Giants of the Deep

I was recently up in Oban, Scotland with my son Mike Jr. We’d booked a couple of days for some pleasure fishing with Ronnie Campbell who runs the charter boat Laura Dawn from Oban.

We were fishing with 4 other anglers and the target would be giant common skate, one of the largest fish a UK angler can target as they can potentially easily exceed 200lbs in weight.

The weather was extremely cold with snow capping all the mountains down to low level and with a savagely cold wind coming in from the north. It was forecast to be sunny though, and the sea calm.

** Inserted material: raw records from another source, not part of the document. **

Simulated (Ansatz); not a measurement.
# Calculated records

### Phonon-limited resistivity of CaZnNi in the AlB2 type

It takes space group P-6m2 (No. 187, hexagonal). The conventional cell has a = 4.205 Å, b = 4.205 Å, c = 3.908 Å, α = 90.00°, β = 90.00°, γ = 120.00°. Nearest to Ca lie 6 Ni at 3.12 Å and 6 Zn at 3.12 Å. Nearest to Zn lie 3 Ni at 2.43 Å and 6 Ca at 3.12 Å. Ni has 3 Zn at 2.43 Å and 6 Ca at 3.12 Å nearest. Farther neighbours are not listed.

The first day we anchored over a mark in 460-feet. Being as I’d caught skate before I elected not to fish to give those yet to catch one the best possible chance. I chose to bottom fish with light gear trying to catch a black mouthed dogfish which also inhabit these deep, dark waters.

Almost straight away a skate was lost, then Glasgow angler Ewen Hill boated a 121lb male fish. This was quickly followed by 154lber for Adam Riach from Keith in Scotland, followed by Essex rod Mark Cole getting his very first ever skate, a whopping 193lb fish.

Mark Cole with a Common Skate of 193lbs

Mike Thrussell Jr, who’d unluckily lost two of the earlier fish when they just briefly picked up then dropped the bait, then struck in to a skate that fought hard diving several times, a sign of a male skate that usually fight much harder than the female fish. It was his first ever skate at 60lbs. A great result for the first day!

Mike Thrussell Jnr with his first skate of 60lbs

I didn’t catch a black mouthed doggie, but I did get a succession of spurdog on luminous Hokkeye rigs.

The second day skipper Ronnie decided to anchor over a deeper hole in 530-feet.
Just as the previous day two skate were lost early on as the hooks simply pulled out after an initial fight, then Ewen Hill hit a huge fish that refused to budge from the seabed. Constant pressure with the rod fully bent for over 15 minutes finally persuaded the fish to move and another 20 minutes of hard work brought the massive fish to the surface. It weighed a clonking 205lbs and was only his third ever skate.

With everyone now having caught a skate it was my turn to take the next run. I was using a Penn International 50 rod and Penn International 30SVW reel loaded with 50lb mono. I’d seen the rod tip shudder as the skate settled on the bait, then the line started to pay out as the fish winged away with its prize.

Mike Thrussell playing his skate on Penn tackle

Wearing a shoulder harness and butt pad to take the strain, I wound hard to fully tighten the line and set the hook. As I did so the rod arched fully over and the skate suctioned down on the seabed like it was glued there.

The tactic now is to bend at the knees slightly and lean backwards. This eases the pressure on you the angler, but maximises pressure via the rod on the fish. It took only 10 minutes of maximum pressure to make the fish move, then as it does you pump the rod upwards and gain line as the rod drops down ready for the next lift upwards. On big fish it’s often best to just gain a few inches of line at a time, but constantly keep them coming up. This is a tactic used by marlin and tuna anglers on big fish that go deep and have to be fought up from vertical deep below the boat.

Gradually the fish came up through the water column, often using its width across the wings to hold in the tide and pressurise the tackle. But steady rod pressure told and the giant of the deep came in to view as first a small white blob down deep, then grew to be a massive white carpet as it reached the surface.

Once aboard the skate are measured by length head to tail and width across the wings and this applied to a mathematical chart that accurately specifies the fish’s weight, my fish achieving a weight of 174lbs. This skate was carrying an old tag in the left wing so had been caught and released on rod and line before. The tag was cleaned, the number read at 4963, then a photo taken and the fish returned carefully to the water to grow some more. The tag number will now tell us, via Glasgow University, when and where the skate was caught previously and if she’s grown since the original capture. Vital information needed for the long term protection of these incredible fish.

Mike Thrussell with his skate of 174lbs

The last fish of the day fell to Adam and was another monster weighing 183lbs.

Seven skate caught in two days and no less than five others lost. But no matter, a great couple of days fishing and memories for all of us that will last a lifetime!